Ok, I really need some advice from some of the experts here on being tough. I am getting very concerned that I have been too easy about this whole situation. While my W's affair was going strong, I had success going dark and GALing, but even then, my boundaries were weak at best. My W definitely respected that I moved on, was living my life, and just let her go. I was great with the kids, and I was always totally solid as a co-parent, even though I was livid at my W. I was too weak when my W would reach out to me though. I kept seeing it as an opportunity to re-connect with her, and it would always just be a fleeting moment, then she was back to full WAW mode. I swear I could literally see her change before my eyes as she realized "Ok, I've still got him, so I don't need to really worry about what I'm doing." I slowly realized this was a problem, and I did hold tough a few times, but before I had to do anything drastic, my W's affair died on its own.
Now that my W's affair is apparently over, our relationship has calmed so much that I worry it's gotten too "easy", for lack of a better word. My W and I are spending much time together with the kids, she regularly invites me to do things with her and the kids, I've had dinner at her house with friends, she even asked me out to a movie (although she then weaseled out of it). We joke and tease each other, and there is some very casual non-sexual physical contact (fun hitting and poking, hand on the shoulder, hugs, etc). We hang out with our friends, and it's almost like we're still together.
However, my W is still pushing for the legal separation, and shows no real interest in reconciliation. She wants to split up our possessions, come to some agreement on financial separation, a schedule for the kids over holidays, etc. She seems happy as can be at her new house, and is enjoying getting it set up for the long haul. We've been separated for 4 months now.

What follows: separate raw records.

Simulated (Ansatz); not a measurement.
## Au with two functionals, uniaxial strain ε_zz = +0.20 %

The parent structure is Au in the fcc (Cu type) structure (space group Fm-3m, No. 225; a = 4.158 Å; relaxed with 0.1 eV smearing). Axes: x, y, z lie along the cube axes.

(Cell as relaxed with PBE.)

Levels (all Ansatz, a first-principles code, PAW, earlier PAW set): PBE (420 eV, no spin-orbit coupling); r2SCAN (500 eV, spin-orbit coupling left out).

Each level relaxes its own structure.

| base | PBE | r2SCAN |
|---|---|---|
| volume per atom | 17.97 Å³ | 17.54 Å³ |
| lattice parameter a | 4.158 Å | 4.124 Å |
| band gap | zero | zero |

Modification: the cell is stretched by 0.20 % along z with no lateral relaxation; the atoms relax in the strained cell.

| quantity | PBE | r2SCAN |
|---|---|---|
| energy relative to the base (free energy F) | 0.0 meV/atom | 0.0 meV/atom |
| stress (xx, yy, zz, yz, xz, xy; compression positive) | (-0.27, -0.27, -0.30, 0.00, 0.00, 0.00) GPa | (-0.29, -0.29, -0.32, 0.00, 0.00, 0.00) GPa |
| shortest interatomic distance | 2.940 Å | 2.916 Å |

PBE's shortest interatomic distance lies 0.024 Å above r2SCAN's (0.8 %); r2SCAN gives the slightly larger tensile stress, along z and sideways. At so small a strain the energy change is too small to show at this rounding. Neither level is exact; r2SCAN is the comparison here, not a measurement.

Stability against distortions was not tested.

I've been going along with the separation proceedings, even though in my state I have no obligation to do so. She has no grounds to divorce me, so if I don't want to agree to separation, there's not a whole lot she can do about it. I'm starting to wonder if I should take a stand and refuse to participate anymore, with the reason that we clearly still enjoy being together and we're still functioning as a family in most ways. On the one hand, will she respect that I'm holding tough for what I want, or will it destroy all the good will between us because here I go again trying to stop her from doing what makes her happy? I'm trying to find the balance between still being loving toward her, yet not letting her manipulate me into a separation I don't really want.
Thanks in advance for advice anyone is willing to offer.